The potential problems with the nozzle attachment disclosed in U.S. Pat. No. 4,785,996 have been addressed in a one-piece nozzle cap manufactured and sold by Nordson Corporation of Amherst, Ohio, the assignee of this invention. The nozzle cap is formed from a section of hex-shaped bar stock such that the mounting nut and annular plate are integrally formed in a single, unitary construction instead of two separate pieces as in U.S. Pat. No. 4,785,996. A bore is drilled and tapped in the hex stock to form the mounting nut portion of the nozzle cap, and the annular plate is formed where such bore terminates. A first side or surface of the annular plate is thus located within the interior of the mounting nut portion of the nozzle cap, and the opposite, second surface is flush with the end of the mounting nut portion so that there is no rim or cavity between the annular plate and mounting nut as in the U.S. Pat. No. 4,785,996 described above.

The one-piece nozzle cap therefore eliminates the collection of adhesive at the outer surface of the annular plate, and prevents installation of the annular plate upside down, which are potential problems with the nozzle attachment disclosed in the U.S. Pat. No. 4,785,996. Nevertheless, a number of difficulties are presented in the installation and fabrication of this one-piece nozzle cap. Although formed in one piece, the nozzle cap can be overtightened on the nozzle of the dispensing device wherein the mounting nut portion is over-torqued causing the annular plate portion to deflect or distort against the nozzle of the dispensing device. This can create the same type of leakage problems between the throughbore in the plate and the air jet bores therein described above in connection with the U.S. Pat. No. 4,785,996.

With respect to the problems created during the machining operation, initially an annular groove or notch must be machined in the first surface of the annular plate to receive pressurized air for the air jet bores, and this is a difficult machining operation because access within the interior of the mounting nut portion of the nozzle cap is restricted. In fact, access is so restricted that a drill bit cannot be introduced at the proper angle within the interior of the mounting nut portion to drill the air jet bores from the high pressure or first surface of the annular plate toward the second surface. As a result, the air jet bores must be drilled from the opposite direction, i.e., from the second surface of the plate having the nozzle tip toward the first surface formed with the annular groove. While not absolutely required, an annular groove is also preferably formed in this second surface to facilitate such drilling operation. These different machining operations are performed on opposite sides of the cap which requires that it be turned over during the machining process which further adds to the time and cost of fabrication of the part.
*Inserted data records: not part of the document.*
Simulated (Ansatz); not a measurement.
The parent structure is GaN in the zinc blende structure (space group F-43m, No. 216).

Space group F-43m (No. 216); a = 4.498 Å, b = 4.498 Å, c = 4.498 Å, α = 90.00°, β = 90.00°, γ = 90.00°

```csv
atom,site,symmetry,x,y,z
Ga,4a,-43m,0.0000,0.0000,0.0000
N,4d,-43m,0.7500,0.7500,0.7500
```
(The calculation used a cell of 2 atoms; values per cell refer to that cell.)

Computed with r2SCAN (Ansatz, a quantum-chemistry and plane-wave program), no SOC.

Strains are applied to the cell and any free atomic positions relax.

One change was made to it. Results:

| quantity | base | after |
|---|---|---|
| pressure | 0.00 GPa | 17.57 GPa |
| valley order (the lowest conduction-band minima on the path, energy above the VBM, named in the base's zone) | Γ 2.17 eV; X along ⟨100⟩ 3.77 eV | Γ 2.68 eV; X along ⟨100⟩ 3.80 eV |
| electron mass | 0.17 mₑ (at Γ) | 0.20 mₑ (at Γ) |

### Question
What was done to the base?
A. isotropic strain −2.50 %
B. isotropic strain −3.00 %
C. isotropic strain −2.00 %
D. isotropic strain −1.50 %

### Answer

Another problem in the machining operation of this nozzle cap is attributable to the inherent dimensional inaccuracies of hex bar stock. Such dimensional inaccuracies create difficulties in machining the air jet holes within the annular plate portion of the nozzle cap with the accuracy required to properly form elongated strands or fibers of adhesive.

It is therefore among the objectives of this invention to provide a nozzle cap adapted to mount to the nozzle of an adhesive dispensing device in order to produce an elongated strand or fiber of adhesive in a spiral pattern on the substrate, which avoids leakage of adhesive received from the dispensing device, which resists clogging with adhesive, which is easy to correctly install, which is comparatively easy and inexpensive to manufacture and which effectively attenuates or stretches an adhesive bead to form an elongated adhesive fiber.

These objectives are accomplished in a nozzle cap adapted for use with an adhesive dispensing device which includes a gun body and a nozzle having an adhesive passageway and an air passageway. In the presently preferred embodiment, the nozzle cap comprises a nozzle mounting portion or nut permanently mounted to a nozzle plate formed with a stepped throughbore and a plurality of spaced air jet bores located radially outwardly from the throughbore. Both the nut and nozzle plate are machined separately, and then are substantially permanently interconnected by roll-forming an end of the nut flush with the peripheral edge of the nozzle plate. When the nut portion of the nozzle cap is assembled on the nozzle of the adhesive dispensing device, the nozzle plate is positioned such that its stepped throughbore communicates with the adhesive passageway in the nozzle and its air jet bores communicate with the air passageway in the nozzle. An adhesive bead is extruded through the stepped throughbore in the nozzle plate, and this bead is impacted by air jets from the spaced air jet bores which stretch or attenuate the adhesive bead to form an elongated adhesive fiber for deposition in a controlled spiral spray pattern onto a substrate.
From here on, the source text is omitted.